Sunday, October 4, 2009

Keeping busy on the weekend

We went to the local farmers' market and picked up half bushels of red peppers ($12) and tomatoes ($10), and a few more ingredients we needed. The entire weekend has been spent doing preserves for the winter :) Here's the tally:

Roasted red peppers: 8 cups, frozen in 1-cup portions
This is an easy one, if you haven't done it before. Just stick whole peppers under the broiler, turning about every 5 minutes, until they are blackened on all sides. Put them in a bowl, cover in plastic wrap and let cool. When they are cool enough to handle, core and remove the seeds, slip off the skins and slice into 1" strips. Save the juices if you can; adding the juice gives a lot of extra flavour to salad dressings, soups, sauces or even dips. The peppers are great on pizza, blended into soups or dips, or even just on bread or a cracker with a bit of cheese.You can store the strips and juice in the freezer for a few months, in the fridge for a week or so (covered with a thin layer of olive oil), or make some or all of them into...

Pickled Roasted Red Peppers: 7 250mL jars
This recipe's from The Complete Book of Year-Round Small Batch Preserving. I'm a big fan of this book and recommend it to anyone interested in preserves, from the beginner to the experienced.

White Wine and Herb Jelly: 9 250mL jars
I can't remember where I got this recipe. It's a pretty jelly with a sprig of your favourite herb inside - it makes lovely Christmas gifts (and for double the gifts, use smaller jars! lol). I used thyme from the garden and a Yellowtail Chardonnay, but you can play with different combinations. This with a bit of Brie on a cracker... Yum!

Tomato Fruit Pickle: 7 250mL jars
This is a recipe passed down from my great-great-grandmother. It's been loved in my family for over 100 years! Amazing, right?! It's a delicious combination of tomatoes, peaches, and mango (our modern substitute for pears and apples), great on crackers.

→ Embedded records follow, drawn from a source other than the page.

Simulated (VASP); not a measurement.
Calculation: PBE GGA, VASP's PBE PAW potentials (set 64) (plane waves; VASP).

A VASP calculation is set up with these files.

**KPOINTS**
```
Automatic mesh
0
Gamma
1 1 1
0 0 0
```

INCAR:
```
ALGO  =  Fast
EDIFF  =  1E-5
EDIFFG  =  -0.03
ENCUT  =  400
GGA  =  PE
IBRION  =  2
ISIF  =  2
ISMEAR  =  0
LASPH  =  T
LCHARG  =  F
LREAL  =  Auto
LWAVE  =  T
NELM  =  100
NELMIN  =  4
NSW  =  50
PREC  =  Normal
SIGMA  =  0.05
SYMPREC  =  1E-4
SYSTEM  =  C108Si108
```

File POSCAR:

Chili Sauce: 16 250mL jars
This is my aunt Marilyn's recipe. It's another one great on crackers, sort of a chutney. We made a double batch!

Salsa: 6 500mL jars
Another from my aunt Marilyn. We added corn to the recipe - I love salsa with corn in it!

Lots of goodies for the pantry. It was a lot of work, but my husband and I did this all together which made it easier and more fun!
l-r: Tomato Fruit Pickle, Chili Sauce, White Wine and Herb Jelly, Pickled Roasted Red Peppers.

If you would like me to share any of these recipes, just leave a comment and let me know which one(s)! The only one I wouldn't share is the one from the cookbook; I imagine that's copyrighted and if you want it, it is so worth the investment to pick up the book - you could even use Swagbucks to get it for free from Amazon.


  1. I have not done any canning this year. Maybe next year. I will have to get your recipes then. The white wine jelly looks pretty good.
    About the only thing I have managed to do is roast some tomatoes in olive oil and herbs and then freeze them for later.
    Next year!

  2. I love roasted peppers! My dad makes them all the time. Of course I'm too lazy/busy to make preserves myself, so it's nice to have parents who give me a whole bunch of theirs. :) It looks like you guys were really busy making all that great stuff. It's making me hungry... Not hungry enough to make any of my own, mind you. :) Enjoy your yummy food!